From 709ca196cc642d8c6f6bd769c270ea59e9e53b12 Mon Sep 17 00:00:00 2001
From: Khoi <minhkhoitran2k3@gmail.com>
Date: Thu, 20 Jul 2023 15:10:39 -0700
Subject: [PATCH] Completed and tested parsers for Libre

---
 Forums/Libre/parser.py | 39 +++++++++++++++++++++++++++++++--------
 1 file changed, 31 insertions(+), 8 deletions(-)

diff --git a/Forums/Libre/parser.py b/Forums/Libre/parser.py
index 1991d7a..c951ad5 100644
--- a/Forums/Libre/parser.py
+++ b/Forums/Libre/parser.py
@@ -7,12 +7,14 @@ from datetime import timedelta
 import re
 
 # Here, we are importing BeautifulSoup to search through the HTML tree
-from bs4 import BeautifulSoup
+from bs4 import BeautifulSoup, ResultSet, Tag
 
 # This is the method to parse the Description Pages (one page to each topic in the Listing Pages)
 
 
-def libre_description_parser(soup):
+
+
+def libre_description_parser(soup: Tag):
     # Fields to be parsed
 
     topic = "-1"  # 0 *topic name
@@ -29,11 +31,34 @@ def libre_description_parser(soup):
 
     topic_found = soup.find("a", {"class": "link text-xl text-zinc-300"}).text
     topic = cleanString(topic_found.strip())
+    
+    original_post: Tag = soup.find("div", {"class": "flex items-start"})
+    
+    original_user = original_post.find("div", {"class": "info-p"}).find("a", {"class": "link"}).text
+    user.append(cleanString(original_user.replace("/u/", "").strip()))
+    
+    original_user_statistics: ResultSet[Tag] = original_post.find("div", {"class": "info-p"}).find_all("span")
+    
+    original_time = original_user_statistics[0].text[2:]

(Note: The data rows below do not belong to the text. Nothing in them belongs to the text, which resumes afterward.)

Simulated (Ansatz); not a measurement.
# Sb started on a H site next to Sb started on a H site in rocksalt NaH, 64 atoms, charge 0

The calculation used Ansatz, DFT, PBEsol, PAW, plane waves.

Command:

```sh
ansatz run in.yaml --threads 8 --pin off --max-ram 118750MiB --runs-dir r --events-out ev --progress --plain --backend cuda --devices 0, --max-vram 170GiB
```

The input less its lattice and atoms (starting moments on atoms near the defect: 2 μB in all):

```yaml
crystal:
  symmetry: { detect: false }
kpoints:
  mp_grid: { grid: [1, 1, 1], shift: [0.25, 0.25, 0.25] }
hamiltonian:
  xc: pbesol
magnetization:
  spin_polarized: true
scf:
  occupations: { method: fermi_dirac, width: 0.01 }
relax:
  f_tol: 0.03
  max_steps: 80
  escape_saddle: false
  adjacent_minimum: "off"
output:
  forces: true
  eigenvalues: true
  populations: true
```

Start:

+    datetime_append = datetime.strptime(original_time, "%Y-%m-%d %H:%M:%S GMT")
+    addDate.append(datetime_append)
+    
+    original_karma = original_user_statistics[1].text[2]
+    reputation.append(cleanString(original_karma.strip()))
+    
+    original_content = soup.find("div", {"class": "content-p"}).text
+    post.append(cleanString(original_content.strip()))
+    
+
+    status.append("-1")
+    interest.append("-1")
+    sign.append("-1")
+    feedback.append("-1")
 
     # Finding the repeated tag that corresponds to the listing of posts
 
     # try:
-    posts = soup.find_all("div", {"class": "flex items-stretch"})
+    posts: ResultSet[Tag] = soup.find_all("div", {"class": "flex items-stretch"})
 
     # For each message (post), get all the fields we are interested to:
 
@@ -42,9 +67,8 @@ def libre_description_parser(soup):
 
         # Finding the author (user) of the post
 
-        user_name = ipost.find("a", {"class": "link"}).text
-        user_name_cleaned = user_name.split("/")[1]
-        user.append(cleanString(user_name_cleaned))  # Remember to clean the problematic characters
+        user_name = ipost.find("p", {"class": "text-zinc-400 text-justify"}).find("a", {"class": "link"}).text
+        user.append(cleanString(user_name.replace("/u/", "").strip()))  # Remember to clean the problematic characters
 
         status.append("-1")
 
@@ -64,6 +88,7 @@ def libre_description_parser(soup):
 
         date_posted = ipost.find("p", {"class": "text-zinc-400 text-justify"}).text
         date_time_cleaned = date_posted.replace(user_name, "")[3:-12]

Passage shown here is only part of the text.